# Compute the electric field in air

1. Jul 29, 2005

### in10sivkid

hi I don't exactly know how to approach this problem

Compute the electric field in air midway bewteen two point charges of 20*10^-8C and -5*10^-8C seperated by a distance of 10cm

i was thinking of finding V of both the charges and finding the difference between them

so V1 = k(20*10^-8C)/(.1m) - k(-5*-10^-8C)/(.1m)
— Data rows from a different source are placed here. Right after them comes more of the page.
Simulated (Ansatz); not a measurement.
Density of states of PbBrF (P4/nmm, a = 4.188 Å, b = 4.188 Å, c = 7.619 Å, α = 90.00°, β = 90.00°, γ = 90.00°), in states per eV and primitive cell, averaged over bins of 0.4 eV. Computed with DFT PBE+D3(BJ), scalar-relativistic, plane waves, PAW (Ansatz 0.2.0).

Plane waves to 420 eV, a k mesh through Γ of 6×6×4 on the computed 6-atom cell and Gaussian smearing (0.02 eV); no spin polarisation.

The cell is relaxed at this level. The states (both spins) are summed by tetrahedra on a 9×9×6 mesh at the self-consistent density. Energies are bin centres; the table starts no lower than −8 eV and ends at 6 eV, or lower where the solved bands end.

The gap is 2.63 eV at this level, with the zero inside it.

where k = 9.0*10^9 N*m^2/C^2

then you know V then you can do V/r = E

am i even close???

thanks :)

2. Jul 29, 2005

### LeonhardEuler

The $\vec{E}$ field at a point due to multiple charges is the sum of the $\vec{E}$ fields from each charge. You do not have to worry about the voltage. As far as the equation V/r=E, I have never heard of it and I am pretty sure that it can only be valid for point charges or spheres, because otherwise I don't even know what "r" refers to.

Last edited: Jul 29, 2005
3. Jul 29, 2005

### in10sivkid

ok then...what formula do i use to calculate E fields given this information...thats how i was thinking to get to E using that equation

electric field = voltage/radius = E = V/r by the way
i got it from my professor in lecture

4. Jul 29, 2005

### OlderDan

In general the relationship between electric potential and electric field is that the change in potential is the work per unit charge to move a charge through an electric field. The customary choice for potential of a point charge is to say the potential is zero infinitely far from the charge. When that choice is made, your equation E = V/r is valid for a single point charge. In your problem, the potential at a point would be the sum of the two potentials from the two charges. If those charges were equal and opposite (they are not in your problem) the potential would be zero midway between them, but the electric field would not be zero. You cannot use E = V/r except for one point charge or a spherically symmetric charge distribution.

What you want to do in your problem is work directly with the electric fields. The electric field from a point charge is the force per unit charge on a test charge used to sample the field. From Coulomb's law this is a vector equal to the Coulomb force on the test charge divided by the test charge. The magnitude is kQ/(r^2) and points toward the charge for negative charges and away from the charge for positive charges. You must add the two vector fields to find the toal field created by the two charges. This is not difficult at the point midway between the two because the field directions are parallel.

5. Jul 29, 2005

### in10sivkid

ok so would this be good then

i did

(9*10^9 N*M2/C2)(20*10-8 C)/(.05)^2 - (9.0*10^9 N*M2/C2)(-5*10^-8 C)/(.05)^2???